Currently we have an ExactSize trait for an Iterator to claim that its size_hint is precise. Unfortunately, all code is forced to assume that ExactSize is exactly that: an unsubstantiated claim. The most we use it for is to allow certain iterator adaptors to implement DoubleEndedIterator iff they wrap an ExactSize iterator. Nice, but meh.
There is however a very real need for a way to unsafely assert that your iterator has a truly exact size. When we deprecated several Vec constructors in favour of iterators + collect, we introduced what I measured to be a 33% perf regression (3 vs 4 units of time when constructing a Vec of 100, 000 elements), because the Vec::from_iter code has to count and constantly branch on the number of elements inserted in case more than the iterator claimed to have is inserted (this is implemented by just calling push
over and over). If we trusted the iterator, we could instead just unconditionally offset the write-head and set the length at the end.
Here are some candidate solutions to the problem:
Make ExactSize an unsafe
trait
I honestly don’t think there’s any iterator that seriously “isn’t sure” about its precision, and you’ll get busted DoubleEnded impls if you’re wrong anyway. This seems relatively harmless to just do. This design has the benefit of having no redundant notion of exactness. Unfortunately we have basically no facilities for specialization, so implementing ExactSize would still be useless today. No reasonable code would only accept ExactSize iterators just for a performance optimization.

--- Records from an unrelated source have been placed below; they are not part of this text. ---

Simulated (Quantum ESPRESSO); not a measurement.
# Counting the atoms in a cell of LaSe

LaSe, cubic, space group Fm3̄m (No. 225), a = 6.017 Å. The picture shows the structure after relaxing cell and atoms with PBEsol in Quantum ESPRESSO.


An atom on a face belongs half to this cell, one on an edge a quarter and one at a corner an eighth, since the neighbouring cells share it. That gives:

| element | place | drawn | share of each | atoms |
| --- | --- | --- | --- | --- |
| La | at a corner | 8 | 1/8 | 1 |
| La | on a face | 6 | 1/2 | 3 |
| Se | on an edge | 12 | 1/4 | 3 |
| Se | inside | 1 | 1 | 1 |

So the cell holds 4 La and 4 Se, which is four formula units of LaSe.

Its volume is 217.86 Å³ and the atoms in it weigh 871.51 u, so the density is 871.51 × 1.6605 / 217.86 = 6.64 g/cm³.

However assuming that we do get some specialization facilities, this would basically be flipping the bird to trait objects, because e.g. a Box<Iterator>
would have its ExactSize-ness erased.
This would also be a breaking change for the current ExactSize trait, which I believe has been stabilized.
Add TrustedExactSize on top of ExactSize
All the same strengths and weakness of the previous design, but with two changes:
- it’s back-compat to add whenever (yay!)
- it further complicates the iterator trait story, while adding basically duplicate notions of ExactSize (boo!)
Add a default-impl’d fn to Iterator
e.g. unsafe exact_size(&self) -> bool { false }
For 99.9% of iterators, this will produce a statically known value, and therefore incur no runtime cost to branch on assuming sufficient optimization (Rust’s favourite kind of optimization).
Over trait-based designs, this design has the following advantages:
- This design is compatible with Trait objects, it just requires an actual runtime branch to occur at the start of the procedure; a fairly trivial cost for
collect
, especially when performing dynamic dispatch on the iterator already. - This design can be used right now, and would be highly ergonomic to use:
if iter.exact_size() { fast } else { slow }
However it has the following drawbacks:
- This leaves us with a duplicate ExactSize trait, as it is still useful for DoubleEnded impls
- The
unsafe
is “wrong” because it should be considered safe to use but not to override. We lack the tooling to express “unsafe overrides”.
That previous thing but with proper unsafe semantics
That’d be p. cool